Nearly three million images taken of Earth from Japan's Advanced Spaceborne Thermal Emission and Reflection Radiometer instrument, ASTER, have been made available to the general public at no cost.

ASTER has been operating aboard NASA's Terra spacecraft since late 1999. The instrument captures images of Earth to map out and monitor the planet's changing surface. To date, ASTER's 16-year-plus database consists of more than 2.95 million individual scenes.

Among some of those amazing scenes captured are images of glacial advances and retreats, crop stress, thermal pollution, coral reef degradation, damage from an EF-5 tornado in Oklahoma, flooding aftermath in Pakistan, volcanic eruptions in Iceland and wildfires in California.

In the past, only topographic maps of Earth were available to the public for free. Any other ASTER data products required a fee to be paid to Japan's Ministry of Economy, Trade and Industry (METI).

Therefore, this new change will not only make it easier for researchers looking to study the Earth using a wide variety of topographical data, but will also allow citizen scientists and students to engage more easily with the science and data behind Earth's geography, surface temperatures, elevation and other features.

"We anticipate a dramatic increase in the number of users of our data, with new and exciting results to come," said Michael Abrams, ASTER science team leader at NASA's Jet Propulsion Laboratory (JPL) in Pasadena, Calif., home to ASTER's U.S. science team.
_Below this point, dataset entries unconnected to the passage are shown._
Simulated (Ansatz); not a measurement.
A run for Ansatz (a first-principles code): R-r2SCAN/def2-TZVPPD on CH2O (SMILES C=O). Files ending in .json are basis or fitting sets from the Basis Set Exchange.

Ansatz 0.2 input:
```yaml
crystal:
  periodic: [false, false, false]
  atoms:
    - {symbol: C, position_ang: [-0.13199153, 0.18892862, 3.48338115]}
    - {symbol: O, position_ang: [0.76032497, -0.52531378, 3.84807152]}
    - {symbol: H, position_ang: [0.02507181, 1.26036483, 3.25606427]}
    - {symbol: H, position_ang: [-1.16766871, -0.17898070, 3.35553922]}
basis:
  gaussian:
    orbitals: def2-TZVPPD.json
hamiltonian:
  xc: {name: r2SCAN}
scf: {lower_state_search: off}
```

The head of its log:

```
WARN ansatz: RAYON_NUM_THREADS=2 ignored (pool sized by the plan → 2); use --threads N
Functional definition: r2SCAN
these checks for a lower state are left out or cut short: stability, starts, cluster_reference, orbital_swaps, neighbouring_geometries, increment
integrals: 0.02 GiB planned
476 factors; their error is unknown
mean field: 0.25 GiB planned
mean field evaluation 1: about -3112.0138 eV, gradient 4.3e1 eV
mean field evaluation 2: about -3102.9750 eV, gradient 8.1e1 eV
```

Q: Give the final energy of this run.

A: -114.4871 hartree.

Created to make detailed maps of the planet's elevation, reflectance and land surface temperature, ASTER captures images in visible and thermal infrared wavelengths, with spatial resolutions ranging from about 50 to 300 feet.

What's more is ASTER's data covers 99 percent of the planet's entire landmass, with one single scene spanning an area that measures about 37-by-37 miles.

Data collected from ASTER is then processed using algorithms developed at the JPL and the National Institute of Advanced Industrial Science and Technology (AIST) in Japan. Images provided by the instrument give scientists a clearer picture of how the planet is changing.

In theory, the release of ASTER's data has implications for monitoring vulnerable wetlands, rates of thermal pollution, coral reef degradation and mapping surface temperatures of soils and geology, to name a few.

The images are available to download from NASA's Land Process Distributed Active Archive Center that is at the U.S. Geological Survey's Earth Resources Observation and Science Center.